Tuesday, July 14, 2020

A short course in the Dismal Science.

Back in the early 90s, I had a some-time art-director partner whose father had done well in the schmata business. The rag trade. The garment industry.

So accordingly, I’ll call her Beth, noticed things as we walked about the city chatting and working that I never would.

At the time, New York was just beginning to be over-run with chain stores. They had just begun their colonial onslaught in the city, killing local businesses, destroying middle-class careers and replacing them with low wage jobs, and shipping people’s dollars away from where they spent them way over to corporate headquarters.

At the time, one of the leading retailers behind this decimation was the Italian clothing manufacturer, Benetton. Let’s say on a Tuesday there were zero Benettons in New York. By Thursday, it seemed, there were a dozen. By the end of the month, 40.



Noticing this, I said to Beth something cynical and Georgian.

“How much Benetton does once city need?”

She replied with remarkable wisdom.

“That’s how retail works,” she said. “You keep expanding to the point of absolute collapse.”

Beth’s summation has stuck with me for parts of four decades. And I see it at work in just about every industry, just about every day.

If you’re as time-worn as I am, you might remember when the Coca-Cola Company had, basically, three products, Coke, Sprite and Tab and the Pepsi-Cola Company had two, Pepsi and Diet Pepsi. Now they probably have 50 products or more. Because the key for their business is monopolizing (or duopolizing) shelf-space. The thinking is probably something like this: if I have 50% of the aisle, I’ll have 50% of the market.

I’ve seen it happen with candy, too. Just the other evening I saw a commercial for “fudge-brownie M&Ms.” Again, I grew up with a choice of two.












Of late when I read reports from business magazines and newspapers about the parlous state of the advertising industry, more often than not, the writer appends the phrase “razor-thin” to the word “margins.” It’s sort of how people almost always add the adjective “untimely” to the word "death".

I wondered what’s behind the razor-thinness of those margins.

And then it hit me.

The advertising industry is doing what other industries are doing. They’re buying urban street corners, or supermarket aisles, or candy-store counters so that they can dominate their sector.

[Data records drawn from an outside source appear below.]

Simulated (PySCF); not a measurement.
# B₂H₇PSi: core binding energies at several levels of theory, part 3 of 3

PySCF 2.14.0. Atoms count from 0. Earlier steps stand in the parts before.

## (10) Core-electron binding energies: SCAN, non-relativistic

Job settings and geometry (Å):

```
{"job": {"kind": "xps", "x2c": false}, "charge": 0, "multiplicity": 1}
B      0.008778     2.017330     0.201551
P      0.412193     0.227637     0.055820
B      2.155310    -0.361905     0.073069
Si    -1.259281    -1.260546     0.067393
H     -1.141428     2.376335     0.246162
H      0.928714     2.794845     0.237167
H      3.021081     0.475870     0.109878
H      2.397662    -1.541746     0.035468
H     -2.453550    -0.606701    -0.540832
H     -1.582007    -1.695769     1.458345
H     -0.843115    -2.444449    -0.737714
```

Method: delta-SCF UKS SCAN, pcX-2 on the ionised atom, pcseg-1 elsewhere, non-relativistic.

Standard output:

Five minutes of “research” reveals that the largest of the five major holding companies employs over 130,000 people. It’s made up of six multi-billion dollar ‘integrated networks,’ six gigantic media companies, a data and insight company (in addition to the data and insight departments at its six integrated agencies), three for monolithic public relations and public affairs companies, two substantial brand consultancies (in addition to those at their integrated agencies), one multi-billion dollar production company and one Health and Wellness entity. Each of these units acts like a mini-holding company of a dozen or more littler agencies. And so on, like Ukrainian nesting dolls.

But the buying up of “ad-industry shelf-space-metaphor” doesn’t end there. Because each of those myriad agencies or virtual agencies or we’re-not-an-agencies has a “proprietary operating system,” a “bespoke insights-gathering discipline,” and about 91 other appurtenances and channel offerings that no-one-else-offers-quite-like-we-do-because-we’re-bespoke-until-spoken-to. And so on. Down to the level of Viennese-style Marzipan-crammed sugar-free, caffeine-free, sustainably-grown, fair-trade soy-milk-chocolate M&Ms.

Now, no holding company might be making money from any of these constituent parts. But that doesn’t matter—at least it doesn't in our shareholder-value-centric ecosystem. What’s important to shareholders is revenue growth and share of market. In short, in our money-maniacal world, revenue is more important than margins. Most agencies are perfectly willing to spend eleven cents to get the last dime out of their clients.

Now, I could be wrong about all of this.

I’m a copywriter and haven’t studied macroeconomics since the early 1970s.

But I do know this. Not long after I was severed from a once-venerable holding-company-held agency, I had a coffee with a friend of mine down on Irving Place. He had reached about the highest heights of our industry. He had had his own very successful award-winning agency, sold it, and then became Vice Chairman at two different multi-national agencies, one of which was perennially in the running for ‘Agency of the Year.’

He has his own little agency again and that afternoon, he told me a story over five-dollar coffees.

“George, my partner is a very smart guy and went pretty high up at _____. But he never reached the point where he was running pitches and putting proposals together. We work together now and I write all the proposals.

“When we first started working together, I sent him a copy of a proposal I had written. Seconds after I sent it, he called me. ‘You’re crazy,’ he told me. ‘No client would ever pay that.’ I told him, ‘that’s about one-third what an agency would charge.’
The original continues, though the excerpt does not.